Financial Access 2010 is the second in an annual series presenting indicators on access to savings, credit, and payment services in banks and regulated nonbank financial institutions. The report updates data on access to financial services from a survey of financial regulators in 142 economies and includes new chapters on financial inclusion mandates and reforms, consumer protection policies and SME finance.

Survey design 
Data were collected through a survey sent to the main financial supervisors, such as central banks or bank supervisory agencies. The survey questionnaire consists of two parts: the statistical table and policy questions.
 
Statistical table
. Similar to the 2009 survey, the 2010 questionnaire collects data on the numbers and volumes of deposit accounts and loans, number of bank branches, automated teller machines, and point-of-service terminals, as well as other measures of the use of financial services by banks and formal regulated nonbank financial institutions. A formal financial institution is a registered business whose primary activity is providing financial services. Formal financial institutions can be regulated or nonregulated. A financial institution is considered regulated if it is subject to regulation and/or supervision by any of the state regulators. The regulatory requirements that apply to such institutions could be prudential or nonprudential. The data were collected for commercial banks and for regulated nonbank financial institutions, adding value to other studies that have preceded it. To make the cross-country comparison of the services provided by the different types of financial institutions possible, the respondents were asked to classify types of regulated institutions into four broad categories:
 
Commercial banks:
Banks with a full banking license. In some countries, the term “universal banks” or other terms may be used. Majority government-/state-owned banks should be included in this category to the extent that they perform a broad set of retail banking functions and are regulated and supervised in the same manner as privately owned banks.
Cooperatives, credit unions, and mutuals: Financial institutions that are owned and controlled by their members (customers), regardless of whether they do business exclusively with their members or with members and nonmembers.
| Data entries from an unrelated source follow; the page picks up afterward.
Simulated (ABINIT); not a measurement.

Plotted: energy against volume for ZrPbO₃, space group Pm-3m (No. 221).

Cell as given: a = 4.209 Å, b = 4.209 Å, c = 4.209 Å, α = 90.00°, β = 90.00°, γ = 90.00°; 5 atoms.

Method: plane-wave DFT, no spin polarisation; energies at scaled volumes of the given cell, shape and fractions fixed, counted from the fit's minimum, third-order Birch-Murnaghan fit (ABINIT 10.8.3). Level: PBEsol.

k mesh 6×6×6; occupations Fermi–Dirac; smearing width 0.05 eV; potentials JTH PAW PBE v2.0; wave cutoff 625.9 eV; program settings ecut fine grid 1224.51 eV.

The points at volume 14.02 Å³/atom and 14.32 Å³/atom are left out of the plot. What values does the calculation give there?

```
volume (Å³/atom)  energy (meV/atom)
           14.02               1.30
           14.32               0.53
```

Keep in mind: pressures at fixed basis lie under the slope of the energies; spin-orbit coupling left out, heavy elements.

Specialized state financial institutions:
Specialized state-owned institutions are extensions of the government whose main purpose is to lend support to economic development and/or to provide savings, payment, and deposit services to the public. They include postal banks, government savings banks, SME lending facilities, agriculture banks, and development banks.

Microfinance institutions:
Institutions whose primary business model is to lend to (and possibly take deposits from) the poor, often using specialized methodologies such as group lending.
 
The data collected using this institutional classification necessarily understate the scale of microfinance because many banks, cooperatives, and specialized state-owned institutions provide microfinance services as part of their activities.
 
Policy questions. The second part of the survey contains questions on regulations relating to the provision of financial services, including financial inclusion mandates, consumer protection, and measurement of SME finance.

Survey sample 
Questionnaires were sent to 151 countries: 13 in East Asia and Pacific, 27 in Europe and Central Asia, 20 in Latin America and the Caribbean, 14 in the Middle East and North Africa, 6 in South Asia, 40 in Sub-Saharan Africa, and 23 in the high-income OECD countries. For practical purposes, most small islands and economies at war were not included. The sample covers more than 94 percent of the world’s population and nearly 98 percent of global GDP.
 
The questionnaires were sent directly to the governors’ offices of central banks. When appropriate, they were also sent to monetary authorities or banking supervisory agencies. Depending on the country and the structure of the regulatory authority, the questionnaires were filled out by one or several of the following departments: research, statistics, supervision, and foreign relations. Of the 151 questionnaires sent, 142 economies responded, for a response rate of 94 percent.
 
The data passed several robustness checks. First, the numbers and values of deposit and loan accounts for banks and other regulated financial institutions were compared with those from the 2009 survey. Where discrepancies exceeded 20 percent from the previous year, extensive follow-up was conducted to verify the numbers or to explain the data differences. Values were also cross-checked with GDP, population, private credit, and deposit statistics available in World Development Indicators and International Financial Statistics databases.
 
Multiple checks for internal consistency and rationality were also conducted. When anomalies were found, the respondents were asked to provide clarifications. In the absence of adequate clarity, the data points were dropped (in only a few cases). 

To improve cross-country data comparability, definitions have been slightly modified from Financial Access 2009.